“As Russia’s online election machinations came to light last year, a group of Democratic tech experts decided to try out similarly deceptive tactics in the fiercely contested Alabama Senate race, according to people familiar with the effort and a report on its results,” the New York Times reports.
What were these tactics?
The project’s operators created a Facebook page on which they posed as conservative Alabamians, using it to try to divide Republicans and even to endorse a write-in candidate to draw votes from Mr. Moore. It involved a scheme to link the Moore campaign to thousands of Russian accounts that suddenly began following the Republican candidate on Twitter, a development that drew national media attention.
“We orchestrated an elaborate ‘false flag’ operation that planted the idea that the Moore campaign was amplified on social media by a Russian botnet,” the report says.
In other words, the tactic was to disseminate false information to damage the Demcorats’ political opponent and suppress voters.

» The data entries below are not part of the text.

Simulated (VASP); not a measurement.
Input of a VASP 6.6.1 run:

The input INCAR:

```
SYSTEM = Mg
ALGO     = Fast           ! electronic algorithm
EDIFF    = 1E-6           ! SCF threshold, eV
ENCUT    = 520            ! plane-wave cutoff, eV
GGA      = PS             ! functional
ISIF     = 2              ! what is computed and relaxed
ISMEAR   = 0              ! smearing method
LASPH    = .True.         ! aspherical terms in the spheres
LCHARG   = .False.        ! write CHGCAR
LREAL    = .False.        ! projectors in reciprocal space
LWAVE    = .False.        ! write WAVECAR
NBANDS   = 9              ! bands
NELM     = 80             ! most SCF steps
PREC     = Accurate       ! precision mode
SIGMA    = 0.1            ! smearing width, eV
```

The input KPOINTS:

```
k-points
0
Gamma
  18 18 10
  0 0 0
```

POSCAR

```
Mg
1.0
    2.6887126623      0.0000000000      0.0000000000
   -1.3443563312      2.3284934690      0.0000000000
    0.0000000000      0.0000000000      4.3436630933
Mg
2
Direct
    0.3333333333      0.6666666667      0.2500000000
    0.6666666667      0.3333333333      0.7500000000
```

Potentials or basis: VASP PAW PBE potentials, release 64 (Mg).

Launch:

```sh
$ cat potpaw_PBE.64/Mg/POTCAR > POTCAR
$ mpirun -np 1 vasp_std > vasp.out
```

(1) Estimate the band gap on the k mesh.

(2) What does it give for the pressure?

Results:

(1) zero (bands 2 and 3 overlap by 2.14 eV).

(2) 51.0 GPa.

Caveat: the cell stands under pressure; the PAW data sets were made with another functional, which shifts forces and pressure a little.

Which sounds remarkably similar to what North Dakota Democrats attempted to do on Facebook earlier this year.
In late October/early November the North Dakota Democratic party created a Facebook page for a phony baloney group called “Hunter Alert,” complete with a logo. That page then disseminated messaging (which the Democrats paid to promote) suggesting that hunters who voted might be putting their out-of-state licenses at risk.
Politifact called the claim a pants-on-fire lie:
After I broke a story about this effort, Senator Heidi Heitkamp defended the actions of her state party. “It is really important people understand the consequences of voting,” she said in response to a question about them.
Facebook itself, battered of late by accusations claiming they facilitate electoral meddling, ultimately pulled the ads.
Back to the New York Times report, if Democrats were dabbling in these tactics in Alabama, could this ad in North Dakota have been part of the same effort?
Either way, it was a despicable attempt at voter suppression, though not the only example of North Dakota Democrats attempting to win with misleading tactics. The party sent out mailers promoting a conservative-leaning independent candidate for Secretary of State, no doubt hoping to split Republican voters enough to give their candidate Josh Boschee the win.
It didn’t work. Boschee lost, and returned to his seat in the Legislature. He’s since been elected the leader of the Democratic caucus in the state House.